Buybacks are the rage in the cash-laden oil industry. Exxon Mobil is buying back about $30 billion of its shares each year. If that continues, Exxon will have repurchased all its stock by about 2024.


This isn’t as absurd as it seems. Oil companies aren’t merely catering to a Wall Street enthralled with buybacks. While such repurchases increase the amount of earnings and assets behind the remaining shares in a company, the party for shareholders would end if assets and profits begin to fall.
And investor-owned oil companies — along with government- owned producers outside the Organization of Petroleum Exporting Countries — are only a few years away from going into decline.


By 2011 or so, these companies, including Royal Dutch Shell Plc and BP Plc in the U.K., France’s Total SA and ConocoPhillips in the U.S., will no longer be able to increase their production, says Charles Maxwell, an analyst at Weeden & Co. in Greenwich, Connecticut.


By 2014, their output will begin a long decline, says Maxwell, who has been involved in the industry for 50 years, mostly as an analyst. “They’ll be in liquidation,” he says.


The industry isn’t finding new crude-oil reserves fast enough to keep up with world demand for gasoline and other fuels made from crude.
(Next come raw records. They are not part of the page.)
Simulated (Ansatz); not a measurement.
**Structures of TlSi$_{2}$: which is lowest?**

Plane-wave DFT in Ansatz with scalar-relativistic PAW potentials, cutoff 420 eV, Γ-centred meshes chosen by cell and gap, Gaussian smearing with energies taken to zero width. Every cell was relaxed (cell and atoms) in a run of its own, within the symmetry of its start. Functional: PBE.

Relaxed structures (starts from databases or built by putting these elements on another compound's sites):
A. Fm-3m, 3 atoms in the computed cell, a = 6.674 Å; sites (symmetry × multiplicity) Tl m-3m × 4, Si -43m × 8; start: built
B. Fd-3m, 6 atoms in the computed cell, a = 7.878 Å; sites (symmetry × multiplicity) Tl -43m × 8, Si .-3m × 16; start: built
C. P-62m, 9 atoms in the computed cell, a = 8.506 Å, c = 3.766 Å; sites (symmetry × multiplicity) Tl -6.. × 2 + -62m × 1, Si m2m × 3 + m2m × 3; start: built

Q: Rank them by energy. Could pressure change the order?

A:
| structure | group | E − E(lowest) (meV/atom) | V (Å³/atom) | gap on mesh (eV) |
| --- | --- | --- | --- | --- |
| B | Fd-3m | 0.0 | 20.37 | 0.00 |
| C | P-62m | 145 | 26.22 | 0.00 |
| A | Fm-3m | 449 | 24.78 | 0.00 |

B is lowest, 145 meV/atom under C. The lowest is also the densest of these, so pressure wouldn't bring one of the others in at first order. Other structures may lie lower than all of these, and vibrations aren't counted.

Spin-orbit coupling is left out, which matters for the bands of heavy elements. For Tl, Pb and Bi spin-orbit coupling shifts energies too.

Right or wrong, oil executives hold back on exploration, insisting that the risk of finding and producing more — even with crude prices of $80 a barrel and more — is too great. Weeden’s Maxwell says the rule of thumb in the industry today is that $45 a barrel is about the breakeven point.


While Exxon Mobil will spend $21 billion this year on exploration and plant improvements, that’s considerably less than it will spend on buying back its shares.


This bodes ill for consuming nations that will become even more dependent on OPEC, many of whose members are politically inimical to them.